Metropolitan News-Enterprise


Wednesday, February 9, 2005


Page 1


C.A. Limits Power to Hear Renewed Summary Judgment Motion


By KENNETH OFGANG, Staff Writer/Appellate Courts


A trial court’s inherent power to revisit its own rulings does not permit it to entertain a renewed summary judgment motion in the absence of new facts or a change in the law, the Court of Appeal for this district ruled yesterday.

Reversing a summary judgment favoring a stock brokerage in a dispute with a former employee over the structure of the company’s stock purchase plan, Div. Seven concluded the trial judge violated Code of Civil Procedure Sec. 437c(f)(2). The statute requires a party moving for summary judgment a second time to establish “newly discovered facts or circumstances or a change of law supporting the issues reasserted.”

The suit was brought as a putative class action by David B. Schachter against Salomon Smith Barney, Inc. and its parent company, now known as Citigroup, Inc.

Plan Challenged

Schachter, a former financial consultant at Smith Barney, challenged a feature of the Capital Accumulation Plan, which allowed employees to apply a portion of their deferred compensation to the purchase of discounted company stock. The shares were restricted and did not vest before the employee had been with the company two years.

If the employee quit or was fired for cause before the two years was up, however, he would lose both the stock and the deferred compensation used to purchase the shares. Schachter claimed that this aspect constituted a deprivation of earned wages, in violation of the Labor Code, as well as common-law conversion and a violation of the Unfair Business Practices Act.

The defendants’ first motion for summary judgment was denied by Los Angeles Superior Court Judge Aurelio Munoz in 2000. Munoz reasoned that unlike a bonus plan, in which the bonus is not earned until the employee has worked for the company the requisite period of time, the CAP required an employee to give back money that the employee had already been paid.

“This amounts to a rebate to the employer in violation of Labor Code [Sec.] 224 since the employee is getting nothing back in return,” Munoz wrote.

Ruling Cited

Two years later, however, the defendants renewed the motion, citing a ruling by Los Angeles Superior Court Judge Carolyn Kuhl upholding the legality of a similar plan offered by another stock brokerage.

Judge Victoria Chaney, to whom the Schachter case had been reassigned, questioned whether she could overturn Munoz’s ruling.

“Judge Kuhl’s opinion, although interesting, is not precedent, it’s not binding on me, and it has no effect in this case,” Chaney wrote. “And it doesn’t really matter whether I agree or disagree with Judge Munoz, the reality is, he made a ruling and we’re all going to be living with it.”

A month later, however, following a case management conference, Chaney granted summary judgment for the defendants under the court’s inherent power to reconsider its own rulings sua sponte.

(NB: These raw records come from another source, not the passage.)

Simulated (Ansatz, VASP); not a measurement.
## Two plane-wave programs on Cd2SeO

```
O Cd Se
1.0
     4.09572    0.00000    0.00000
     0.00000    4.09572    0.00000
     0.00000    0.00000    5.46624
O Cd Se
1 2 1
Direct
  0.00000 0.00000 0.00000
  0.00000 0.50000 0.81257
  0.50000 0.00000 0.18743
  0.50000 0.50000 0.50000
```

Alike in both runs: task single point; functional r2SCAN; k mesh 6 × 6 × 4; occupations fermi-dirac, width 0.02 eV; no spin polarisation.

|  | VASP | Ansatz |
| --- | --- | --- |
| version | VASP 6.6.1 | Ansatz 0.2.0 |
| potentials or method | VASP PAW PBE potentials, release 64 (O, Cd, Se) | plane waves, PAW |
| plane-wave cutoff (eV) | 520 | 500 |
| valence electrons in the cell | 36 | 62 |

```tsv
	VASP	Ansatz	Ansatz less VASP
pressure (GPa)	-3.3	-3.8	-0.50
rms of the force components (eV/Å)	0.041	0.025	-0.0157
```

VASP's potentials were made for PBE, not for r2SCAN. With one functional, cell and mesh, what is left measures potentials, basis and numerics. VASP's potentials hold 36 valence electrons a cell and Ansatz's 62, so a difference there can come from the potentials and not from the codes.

But Justice Laurie Zelon, writing for the Court of Appeal, said Sec. 437c(f)(2) limits the court’s discretion to reconsider its denial of a summary judgment.

Cases Distinguished

Zelon distinguished cases involving Sec. 1008, the general reconsideration statute. Those cases have held that Sec. 1008 either does not apply to the court’s reconsideration of an interim ruling on its own motion, or is unconstitutional to the extent it purports to preclude a court from granting reconsideration.

Zelon concluded that “as a general matter,” a trial court has inherent constitutional authority to correct its own rulings, either sua sponte or on a party’s motion, and that this authority extends to a sua sponte reconsideration of a denial of summary judgment.

“However, the Legislature enacted a specific limitation on the parties out of a concern for abuse of the summary adjudication process, and the burden such motions can impose on a party’s resources,” the justice wrote. Absent a request by the court, Zelon  wrote, the renewal of the motion, absent compliance with Sec. 437c(f)(2), violates the legislative intent, even if the moving parties “used their motion to request the court to act ‘sua sponte.’”

Attorneys on appeal were Ashley D. Posner and Barbara Brudno of the Law Offices of Ashley D. Posner for the plaintiff and Raoul D. Kennedy, David Pattiz, Douglas B. Adler and Seth M. Schwartz of Skadden, Arps, Slate, Meagher & Flom for the defendants.

The case is Schachter v. Citigroup, Inc., 05 S.O.S. 732.